The landscape of Abazon is dry -- a parched, sun-bleached Kangan desert pockmarked by anthills. After two years without rain or aid from Bassa, the seat of power, six elders have come to the city to petition the President for help.
In his fictional African nation, Chinua Achebe presents a notion of faltering government from within and without. From the perspectives of a government Commissioner (Chris), the Editor in Chief of the national newspaper (Ikem) and the woman important to them both (Beatrice), we are shown a crumbling regime from both a humorous and a tragic point of view.
The anthills of the title, an image re-used throughout the novel, are manyfold. They represent the indecision and hesitation of government officials to question their leader, burying themselves like ants in the dry soil of the savannah. They represent cracks in the landscape brought to light by the death of vegetation because of the oppressive sun -- a metaphorical parallel to the fractures in a government exposed by incompetence from above. As in other African literature, however, as physical features of the land they also stand on their own merits -- blisters on the earth itself, a punishment from above.
Achebe's novel is difficult in that there is no moral absolute. No character is flawless and though there is a clear desire on the part of the reader for the government to fall, it is unclear what it would achieve and what would replace it. What is clear is the distinction made between the educated characters and the 'peasants' as they are known in an integral speech given by the Editor, Ikem. Not only in terms of the comparisons between how they live, but also in their speech itself.
The central group of characters around which the novel revolves speak in a formal, perfect English. The divide between class manifests itself in a dense pidgin dialect that almost makes those characters too difficult to understand. Ironically, some of the most profound statements are made by these characters, and the novel is concluded on a question phrased to an English-educated Beatrice from Ikem's girlfriend in this dialect.
In a way, it causes the reader to question the truly important characters in the novel. Chris often talks about how he, the President, and Ikem are the three most important people in Kangan, but in a way he is incorrect. Ikem's fundamentally communist ideals would argue that it is the 'peasants' and workers that are the important citizens, and indeed it is these proletariat that end up moving the plot and the fall of the government forward.

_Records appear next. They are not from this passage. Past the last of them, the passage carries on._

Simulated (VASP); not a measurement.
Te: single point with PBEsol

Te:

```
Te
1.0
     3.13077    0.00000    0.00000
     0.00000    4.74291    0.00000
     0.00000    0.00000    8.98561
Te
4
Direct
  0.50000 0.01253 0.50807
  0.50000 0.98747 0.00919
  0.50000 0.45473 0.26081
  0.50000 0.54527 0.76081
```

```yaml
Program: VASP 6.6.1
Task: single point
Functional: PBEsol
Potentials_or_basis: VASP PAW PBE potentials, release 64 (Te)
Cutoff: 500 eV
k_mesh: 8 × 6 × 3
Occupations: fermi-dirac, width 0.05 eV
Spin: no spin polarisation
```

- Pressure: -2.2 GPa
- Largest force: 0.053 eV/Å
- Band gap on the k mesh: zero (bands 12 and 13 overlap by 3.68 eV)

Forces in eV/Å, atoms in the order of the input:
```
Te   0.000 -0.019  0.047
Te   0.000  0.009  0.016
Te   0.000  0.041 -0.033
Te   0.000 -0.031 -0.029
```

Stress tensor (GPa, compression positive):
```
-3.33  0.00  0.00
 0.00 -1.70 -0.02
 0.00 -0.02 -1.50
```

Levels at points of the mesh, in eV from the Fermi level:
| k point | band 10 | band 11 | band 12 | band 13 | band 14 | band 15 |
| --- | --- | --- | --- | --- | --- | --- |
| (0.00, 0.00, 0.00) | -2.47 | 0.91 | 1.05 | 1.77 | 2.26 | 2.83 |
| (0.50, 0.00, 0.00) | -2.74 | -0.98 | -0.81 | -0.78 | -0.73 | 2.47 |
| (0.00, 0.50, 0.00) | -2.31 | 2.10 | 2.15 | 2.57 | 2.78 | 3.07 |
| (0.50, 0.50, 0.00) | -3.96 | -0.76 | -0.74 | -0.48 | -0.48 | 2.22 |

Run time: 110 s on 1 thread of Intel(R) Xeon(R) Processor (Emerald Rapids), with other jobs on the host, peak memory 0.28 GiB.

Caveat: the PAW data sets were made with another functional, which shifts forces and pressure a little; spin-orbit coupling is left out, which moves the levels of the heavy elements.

Achebe's writing often has a very distinct agenda -- a quality that his characters defend in Anthills of the Savannah as an admirable trait in itself, because everyone has an agenda; it is up to them whether or not it is advertised. In this case, forcing the reader to decipher the dialect that is in many ways completely divorced from English is paramount: at first, the dialog is so incomprehensible it feels almost natural to dismiss it, ignore it, and focus instead on what we readily understand. But, throughout reading the novel, we learn how important those characters and their words are, and sympathize with them more effectively. Though manipulative, it is a manipulation that teaches us to question our very instincts, and stays with us beyond just the reading of the novel.